Shaun King shares more than just a last name with the Rev. Martin Luther King Jr.
As a journalist and civil rights leader, Shaun King’s passion for equality and accountability from law enforcement has catapulted him to one of the nation’s foremost leaders in the fight against social injustice.
He will speak about his experiences and activism Jan. 23 in Rackham Auditorium as part of the university’s 31st annual Rev. Dr. Martin Luther King Jr. Symposium. The purpose of the event is to gather and unite people for the purpose of building the social justice movement, calling for more activism and defining what that means for the 21st century. The program will begin at 5:30 p.m.
“I am a historian by training. I will be trying to give where we are in 2017 some historical context,” he says of his U-M talk. “We have made a lot of assumptions about 2017 and about our future as a nation that I think have been proven false.
“We thought we had progressed much more than we really have. What the past few years have taught us is that we are up against problems just as big as what Dr. King was up against. Some of them are different, but they are just as challenging, and sometimes even more challenging, and systemic and deeply rooted,” he explains.
King, 37, is a senior justice writer at the New York Daily News, a regular political commentator on the Tom Joyner Morning Show and previously was the justice writer for Daily Kos, a political blogging website. He has written extensively about the Black Lives Matter movement, covering discrimination, police brutality, the prison-industrial complex and social justice in the wake of violence in New York, Baltimore, Cleveland, Missouri, South Carolina and other states.

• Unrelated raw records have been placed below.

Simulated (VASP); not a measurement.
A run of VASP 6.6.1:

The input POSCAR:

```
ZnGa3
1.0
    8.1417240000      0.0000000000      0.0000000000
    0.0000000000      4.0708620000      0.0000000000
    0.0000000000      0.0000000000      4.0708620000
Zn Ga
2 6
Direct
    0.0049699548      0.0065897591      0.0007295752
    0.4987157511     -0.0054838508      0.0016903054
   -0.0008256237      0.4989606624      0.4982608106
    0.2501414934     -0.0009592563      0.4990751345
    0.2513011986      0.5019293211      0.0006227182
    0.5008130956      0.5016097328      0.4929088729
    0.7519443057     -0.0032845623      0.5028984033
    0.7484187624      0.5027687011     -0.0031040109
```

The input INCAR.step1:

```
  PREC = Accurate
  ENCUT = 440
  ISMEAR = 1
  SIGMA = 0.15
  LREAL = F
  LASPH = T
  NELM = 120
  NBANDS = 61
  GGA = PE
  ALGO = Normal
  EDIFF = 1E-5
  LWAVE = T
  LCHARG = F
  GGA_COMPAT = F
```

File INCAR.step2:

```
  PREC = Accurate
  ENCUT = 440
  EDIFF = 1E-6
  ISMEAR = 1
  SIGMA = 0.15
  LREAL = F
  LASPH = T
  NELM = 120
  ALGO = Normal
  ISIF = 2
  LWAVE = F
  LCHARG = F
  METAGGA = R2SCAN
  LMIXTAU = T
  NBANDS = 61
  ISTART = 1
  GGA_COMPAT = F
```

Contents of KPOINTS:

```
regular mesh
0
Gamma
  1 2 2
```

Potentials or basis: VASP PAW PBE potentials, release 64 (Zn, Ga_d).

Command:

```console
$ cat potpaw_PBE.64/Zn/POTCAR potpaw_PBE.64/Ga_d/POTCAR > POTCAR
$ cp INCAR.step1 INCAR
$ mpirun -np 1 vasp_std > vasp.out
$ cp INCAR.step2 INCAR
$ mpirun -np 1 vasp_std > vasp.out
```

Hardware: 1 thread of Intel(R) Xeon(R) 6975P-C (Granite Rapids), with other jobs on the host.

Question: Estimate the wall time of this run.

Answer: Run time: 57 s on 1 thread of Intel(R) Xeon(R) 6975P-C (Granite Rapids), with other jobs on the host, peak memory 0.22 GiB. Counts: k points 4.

He travels the country delivering messages, but says he particularly enjoys talking to college students.
“I speak at four or five colleges a month, every month of the year. The biggest challenge of speaking to today’s college students is that because they are already so incredibly informed, it can be difficult to tell them something they don’t already know. What I try to do is bring what they already know together and give it historical context,” King says.
“I see it as an opportunity. Young people, throughout history, have always been the lifeblood of every movement for civil and human rights. When I speak to them, I am honored. I know that in my midst are the next leaders who will change the world and make it a better place.”
The event is free and open to the public, but tickets are required. Early bird student tickets are available through Jan. 14 by pick-up at the Michigan Union Ticket Office only. Student IDs are required and tickets are limited to one per person. Tickets are available to students outside of U-M as well.
Tickets will be available to the public, including U-M faculty and staff, Jan. 16-23 at the Michigan Union Ticket Office and by phone at 734-763-8587. Ticket office hours are Monday-Friday, 9 a.m.-6 p.m. and Saturday, 9 a.m.-1 p.m.